The idea that innovation and new technology have stopped driving growth is getting increasing attention. But it is not well founded
BOOM times are back in Silicon Valley. Office parks along Highway 101 are once again adorned with the insignia of hopeful start-ups. Rents are soaring, as is the demand for fancy vacation homes in resort towns like Lake Tahoe, a sign of fortunes being amassed. The Bay Area was the birthplace of the semiconductor industry and the computer and internet companies that have grown up in its wake. Its wizards provided many of the marvels that make the world feel futuristic, from touch-screen phones to the instantaneous searching of great libraries to the power to pilot a drone thousands of miles away. The revival in its business activity since 2010 suggests progress is motoring on.
So it may come as a surprise that some in Silicon Valley think the place is stagnant, and that the rate of innovation has been slackening for decades. Peter Thiel, a founder of PayPal, an internet payment company, and the first outside investor in Facebook, a social network, says that innovation in America is “somewhere between dire straits and dead”. Engineers in all sorts of areas share similar feelings of disappointment. And a small but growing group of economists reckon the economic impact of the innovations of today may pale in comparison with those of the past.
Some suspect that the rich world’s economic doldrums may be rooted in a long-term technological stasis. In a 2011 e-book Tyler Cowen, an economist at George Mason University, argued that the financial crisis was masking a deeper and more disturbing “Great Stagnation”. It was this which explained why growth in rich-world real incomes and employment had long been slowing and, since 2000, had hardly risen at all (see chart 1). The various motors of 20th-century growth—some technological, some not—had played themselves out, and new technologies were not going to have the same invigorating effect on the economies of the future. For all its flat-screen dazzle and high-bandwidth pizzazz, it seemed the world had run out of ideas.
The argument that the world is on a technological plateau runs along three lines. The first comes from growth statistics. Economists divide growth into two different types, “extensive” and “intensive”. Extensive growth is a matter of adding more and/or better labour, capital and resources. These are the sort of gains that countries saw from adding women to the labour force in greater numbers and increasing workers’ education. And, as Mr Cowen notes, this sort of growth is subject to diminishing returns: the first addition will be used where it can do most good, the tenth where it can do the tenth-most good, and so on. If this were the only sort of growth there was, it would end up leaving incomes just above the subsistence level.
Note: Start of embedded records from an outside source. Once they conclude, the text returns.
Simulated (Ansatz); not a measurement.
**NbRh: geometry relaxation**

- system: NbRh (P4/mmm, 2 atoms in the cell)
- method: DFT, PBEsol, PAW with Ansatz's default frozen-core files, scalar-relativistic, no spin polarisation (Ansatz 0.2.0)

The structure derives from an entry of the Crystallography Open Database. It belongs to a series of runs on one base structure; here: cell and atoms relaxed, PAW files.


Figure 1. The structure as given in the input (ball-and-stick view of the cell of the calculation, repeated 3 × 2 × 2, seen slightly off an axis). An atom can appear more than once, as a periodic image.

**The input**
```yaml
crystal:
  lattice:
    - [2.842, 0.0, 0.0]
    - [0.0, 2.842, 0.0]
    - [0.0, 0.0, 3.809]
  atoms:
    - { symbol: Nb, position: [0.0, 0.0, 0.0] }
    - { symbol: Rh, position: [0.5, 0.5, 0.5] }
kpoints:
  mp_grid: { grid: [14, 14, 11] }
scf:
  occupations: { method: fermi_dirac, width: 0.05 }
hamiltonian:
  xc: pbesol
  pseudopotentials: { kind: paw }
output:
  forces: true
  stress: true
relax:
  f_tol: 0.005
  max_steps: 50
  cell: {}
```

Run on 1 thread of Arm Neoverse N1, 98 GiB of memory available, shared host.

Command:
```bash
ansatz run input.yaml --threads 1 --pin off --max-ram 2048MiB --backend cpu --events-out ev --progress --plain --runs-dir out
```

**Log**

Intensive growth is powered by the discovery of ever better ways to use workers and resources. This is the sort of growth that allows continuous improvement in incomes and welfare, and enables an economy to grow even as its population decreases. Economists label the all-purpose improvement factor responsible for such growth “technology”—though it includes things like better laws and regulations as well as technical advance—and measure it using a technique called “growth accounting”. In this accounting, “technology” is the bit left over after calculating the effect on GDP of things like labour, capital and education. And at the moment, in the rich world, it looks like there is less of it about. Emerging markets still manage fast growth, and should be able to do so for some time, because they are catching up with technologies already used elsewhere. The rich world has no such engine to pull it along, and it shows.